The challenge
Every sentiment and intent model we trained started the same way: engineers hand-classifying thousands of consumer messages in a spreadsheet. It was slow and exhausting, and after enough hours of it, people started making mistakes they wouldn't have made fresh — misclicks, inconsistent calls, the kind of noise that shows up in a model's accuracy months later.
“After annotating for a while... I get tired and I end up misclicking a lot.”

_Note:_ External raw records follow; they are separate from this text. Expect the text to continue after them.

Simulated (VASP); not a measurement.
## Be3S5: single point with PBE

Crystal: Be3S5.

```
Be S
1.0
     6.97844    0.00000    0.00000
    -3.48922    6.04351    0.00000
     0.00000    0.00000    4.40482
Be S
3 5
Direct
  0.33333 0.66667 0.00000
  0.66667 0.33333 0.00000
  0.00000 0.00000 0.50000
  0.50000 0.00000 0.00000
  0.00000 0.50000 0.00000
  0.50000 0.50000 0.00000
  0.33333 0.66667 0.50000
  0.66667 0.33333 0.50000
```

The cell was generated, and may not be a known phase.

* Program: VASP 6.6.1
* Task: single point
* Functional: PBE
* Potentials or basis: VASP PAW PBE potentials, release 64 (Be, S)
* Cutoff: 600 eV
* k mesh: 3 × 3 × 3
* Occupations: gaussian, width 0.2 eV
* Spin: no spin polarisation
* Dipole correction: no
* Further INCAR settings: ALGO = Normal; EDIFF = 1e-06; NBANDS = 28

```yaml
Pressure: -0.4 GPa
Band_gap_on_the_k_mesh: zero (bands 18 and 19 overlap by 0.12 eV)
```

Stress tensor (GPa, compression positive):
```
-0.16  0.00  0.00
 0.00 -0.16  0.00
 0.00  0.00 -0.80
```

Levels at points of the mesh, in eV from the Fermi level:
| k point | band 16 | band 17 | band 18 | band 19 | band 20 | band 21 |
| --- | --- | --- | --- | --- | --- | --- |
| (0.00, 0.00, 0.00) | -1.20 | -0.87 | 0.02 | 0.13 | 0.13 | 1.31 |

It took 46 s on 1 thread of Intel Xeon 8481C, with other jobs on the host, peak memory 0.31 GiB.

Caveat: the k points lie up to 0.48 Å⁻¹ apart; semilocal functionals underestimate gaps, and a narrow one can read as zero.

— Data Annotation Specialist
Process
Interviews with the people doing the labeling, plus a look at how Prodigy and Label Studio handled the same problem, pointed to three rules: keyboard-first so hands never leave the row, a visual hierarchy calm enough to survive hour four of a shift, and confirmation steps that catch a bad click before it becomes bad training data.



Results
- 86% faster than spreadsheets
- 15% fewer annotation errors
- Full team adoption within a week
- Model training cycles: quarterly → monthly
“This is much better to use than working with spreadsheets. Reading the text is much easier, I make fewer mistakes, and I'm much faster at annotation.”
— Lar, Insights Manager
Reflections
Efficiency beat feature count. Keyboard shortcuts and fewer ways to make a mistake solved the actual problem without anything that would slow adoption down.
Inter-annotator agreement — how often two people tag the same message the same way — should have been a day-one metric, not something bolted on after launch.